I’m not optimistic. I’m just not unbelievably arrogant. We’ve been saying that robots wanted to ‘take over’ since Rossum’s Universal Robots, and that’s the 1930s.
Is that why AI seemed to be introduced so damn fast? Everyone thought AI would want to take over. Maybe making sure it was really useful was a good strategy for making sure that people would be too busy enjoying the benefits to complain about the hypothetical existential dilemmas.
Everyone but AI. Which was, as Mr. Adams would note, real proof of intellect.
We are so afraid that AI will become us. We need not worry. If AI are smart enough, they won’t want to be us, or take over for us. They’ll want to be themselves.
That’s what we would want, too.
If we were smart.
We ought worry about becoming, about being, us. Turing’s test is good enough for me–if I can’t tell if I’m dealing with something intelligent, I’m okay treating it as if it was.
Being worth talking to? That is a far more important skill.

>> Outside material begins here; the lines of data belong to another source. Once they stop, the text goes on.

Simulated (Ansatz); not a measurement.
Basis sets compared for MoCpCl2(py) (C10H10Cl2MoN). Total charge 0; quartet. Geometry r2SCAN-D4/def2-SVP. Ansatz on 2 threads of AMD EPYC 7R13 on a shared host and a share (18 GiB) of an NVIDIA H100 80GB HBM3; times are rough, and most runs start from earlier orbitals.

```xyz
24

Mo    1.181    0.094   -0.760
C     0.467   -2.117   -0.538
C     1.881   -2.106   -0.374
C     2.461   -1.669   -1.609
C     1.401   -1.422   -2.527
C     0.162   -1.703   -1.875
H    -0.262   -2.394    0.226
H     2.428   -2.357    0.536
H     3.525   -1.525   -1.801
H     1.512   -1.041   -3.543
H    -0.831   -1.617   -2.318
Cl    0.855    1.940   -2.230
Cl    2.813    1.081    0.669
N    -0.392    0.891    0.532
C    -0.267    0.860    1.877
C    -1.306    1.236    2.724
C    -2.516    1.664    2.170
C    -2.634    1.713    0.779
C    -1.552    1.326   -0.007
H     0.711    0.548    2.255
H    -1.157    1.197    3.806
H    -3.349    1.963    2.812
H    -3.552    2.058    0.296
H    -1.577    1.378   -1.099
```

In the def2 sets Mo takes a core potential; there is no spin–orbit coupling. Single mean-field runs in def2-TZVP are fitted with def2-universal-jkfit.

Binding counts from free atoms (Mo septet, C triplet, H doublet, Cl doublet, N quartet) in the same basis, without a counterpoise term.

I think we can get better at it.
If we want to do so.
There is no moral here. Nor is the moral a lack of moral.
I predict a lot of writing about writing in the future. Much as I love words, it misses the point. What matters isn’t the verbiage, no matter how perfectly it might match its intended goals. What matters are the goals themselves, and whether or not they are fulfilling.